County tallying hail damageInformation still coming in from insurers after May storm.
By: Ross Dolan, The Daily Republic
Two months afterward, Davison County is still wrapping up details from the May 5 hail storm. Auditor Susan Kiepke told the county commissioners during their regular Tuesday meeting at the courthouse that 14 county vehicles and one trailer were damaged in the storm, but they are considered repairable.
Three Sheriff’s Office vehicles, due to age and extensive damage, were totaled.
Kiepke said Claims Associates, the county’s insurer, has estimated the county’s net vehicle losses at $71,395. Kiepke did not have current information on damage to county buildings.
Sheriff Dave Miles recommended junking the department’s damaged 2001 Ford Expedition and putting the $4,475 adjustment toward a replacement. Miles said the Expedition needs $1,500 in transmission work that would have to be done before it could be sold. The county will keep the two other vehicles, but they will not be repaired.
The May 5 hail storm also affected the Central Electric Cooperative Building at 1420 N. Main St. The county has tentatively set Aug. 1 as the closing date for its $575,000 purchase of the building, which will be converted to space for the commissioners and county nurses.
But before that can happen, the commissioners must decide if they want to take an insurance settlement of more than $100,000 for roof damage, or have Central Electric repair all damage before the county takes possession.
Commission Chairman John Claggett directed Maintenance Supervisor Mark Ruml to closely investigate the extent of the damage and to secure roof replacement bids from contractors.
Commissioner Gerald Weiss favors getting the building fixed before the county takes possession.
“I’d hate to take the money and run and leave the building set there all beat up,” he said.
Homeland Security appointments
Commissioners appointed county Emergency Management Director Jim Montgomery and Jail Administrator Don Radel as county representatives to the Region 6 Homeland Security Review Committee. Their job will be to help review and prioritize area requests for homeland security grant funds and pass the requests on to the regional committee.
Counties and cities in Region 6 have until the end of August to submit applications for Homeland Security funds. State Homeland Security Director James Carpenter said Region 6 will have $232,806 available this year.
Region 6 includes the counties of: Davison, Brookings, Kingsbury, Beadle, Sanborn, Miner, Hanson, Hutchinson, Bon Homme and Yankton.
Money can be used for items such as video monitoring systems, computer security and public warning systems.

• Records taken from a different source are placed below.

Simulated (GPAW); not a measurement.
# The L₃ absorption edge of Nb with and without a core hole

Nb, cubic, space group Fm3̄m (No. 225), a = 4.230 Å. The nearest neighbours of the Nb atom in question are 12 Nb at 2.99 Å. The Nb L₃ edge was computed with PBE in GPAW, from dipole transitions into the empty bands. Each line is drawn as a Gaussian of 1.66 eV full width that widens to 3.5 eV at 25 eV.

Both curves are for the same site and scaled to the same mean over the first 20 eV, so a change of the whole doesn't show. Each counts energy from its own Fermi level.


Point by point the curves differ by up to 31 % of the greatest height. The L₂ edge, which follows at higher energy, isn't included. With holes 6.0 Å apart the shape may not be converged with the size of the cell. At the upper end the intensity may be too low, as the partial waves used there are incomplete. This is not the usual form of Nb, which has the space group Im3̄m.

• Highway Superintendent Rusty Weinberg said Civil Design, a Brookings-based civil engineering firm, has completed its inspection of the county’s bridges and will submit its report later this month. Preliminary reports indicate there are no new major problems, Weinberg said, but several spans will require minor repairs. By law, bridges 20 feet or longer must inspected every other year.
• Weinberg also announced two upcoming closings to County Highway 41: On July 9, Highway 41 will be closed for the day between 395th and 396th avenues; on July 23, the same stretch of road will be closed for the installation of a box culvert. The road will remain closed until September.
• Commissioners noted that the South Dakota Department of Transportation will hold a 7 p.m. July 19 public hearing at the Mitchell Technical Institute Technology Center on the 2013 State Transportation Improvement Program. The meeting seeks public input on upcoming highway projects.